RIO RANCHO, N.M. — It’s the tail end of a Rotary meeting as two men named Jim prepare to relive a portion of war that has followed them most of their lives.
Jim McCracken goes first, pushing through any awkwardness he may feel sharing his memories of war with a complete stranger.
“It reminds me of a bunch of guys that gave their lives voluntarily without any qualms at all,” he said.
McCracken, who flew a C-123 Provider cargo plane during the Vietnam War, said many of his close friends and colleagues died during a time when many in the U.S. were not very supportive of their efforts.
“It wasn’t a good time to be in the military,” he said. “Now that time has passed and many people understand the entire story behind why we were there, things have changed for the better.”

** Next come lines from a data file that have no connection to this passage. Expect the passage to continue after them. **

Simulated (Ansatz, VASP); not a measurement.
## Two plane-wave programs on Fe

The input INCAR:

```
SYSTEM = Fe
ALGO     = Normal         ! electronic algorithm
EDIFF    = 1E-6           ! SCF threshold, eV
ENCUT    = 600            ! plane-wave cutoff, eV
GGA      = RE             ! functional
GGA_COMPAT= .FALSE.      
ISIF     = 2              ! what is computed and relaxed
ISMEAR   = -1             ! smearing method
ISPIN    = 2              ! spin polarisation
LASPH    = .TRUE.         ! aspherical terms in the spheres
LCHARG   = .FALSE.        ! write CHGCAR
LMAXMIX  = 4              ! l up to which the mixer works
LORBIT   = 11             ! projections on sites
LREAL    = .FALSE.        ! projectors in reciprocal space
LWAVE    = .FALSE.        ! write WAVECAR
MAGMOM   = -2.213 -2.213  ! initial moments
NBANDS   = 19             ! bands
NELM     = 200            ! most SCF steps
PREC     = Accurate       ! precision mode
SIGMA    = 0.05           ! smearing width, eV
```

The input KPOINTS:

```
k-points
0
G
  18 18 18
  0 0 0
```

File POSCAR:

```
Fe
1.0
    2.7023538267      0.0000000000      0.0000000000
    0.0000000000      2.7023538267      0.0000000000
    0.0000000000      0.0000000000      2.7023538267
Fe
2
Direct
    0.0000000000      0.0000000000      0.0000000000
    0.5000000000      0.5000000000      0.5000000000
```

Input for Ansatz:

Things have changed so much that McCracken, along with fellow Rotarian Jim Wheatley, who served in the Army during the Vietnam War, have bought flags in remembrance of those closest to them during the war.
These flags are part of the Rotary Club of Rio Rancho’s very first Field of Honor, which will be held at the Rio Rancho Sports Complex and include a ceremony at 2 p.m. Nov. 11.
The Rotary Club is selling 250 flags at $40 each for those in the community who wish to honor a first responder, military member or a fallen service member.
The flags will be on display Nov. 9-11, with purchasers being able to take them home after the ceremony. Each flag is 3-feet-by-5-feet and comes with a pole and mounting stand.
Wheatley has bought 15 flags – representing the 15 fallen soldiers.
“For me, the ‘Field of Honor’ is very important because we never want to forget the sacrifices that these men gave,” he said.
Wheatley said he was a 1st Division rifle company commander when he entered the Vietnam War in 1965.
“During the time I was involved in ground operations, I lost 15 men in my company,” he said solemnly. “I didn’t really know them very well, but I was there when they paid the ultimate price.”
Wheatley said he sought closure to this chapter of his life by returning to Vietnam twice, in 2002 and 2004.
“The second time I went back, I took my wife and we found the very area in Lai Khe, which is just north of Saigon, where I was stationed for a year,” he said. “I got very emotional standing there, because the whole thing came rushing back to me. I was on the ground with these men side by side, and I can still remember incidents when these soldiers were killed.”
Wheatley said, emotional response aside, he was glad he went back and took his wife so she could get the full picture of what he was writing to her about from the field all those years ago.
McCracken had the same sentiment, yet he said he didn’t carry the weight of Post Traumatic Stress Disorder although he missed the men he served with very much.
“I was with a bunch of guys that I really loved,” he said. “We lost them in a situation where they shouldn’t have been lost, and that’s really all I have to say.”
McCracken said closure for him came with him accepting the war was out of his control.
“There’s not much else to say about it…Going to war was something we did and something we are proud of and something that we hope no one else has to do,” he said.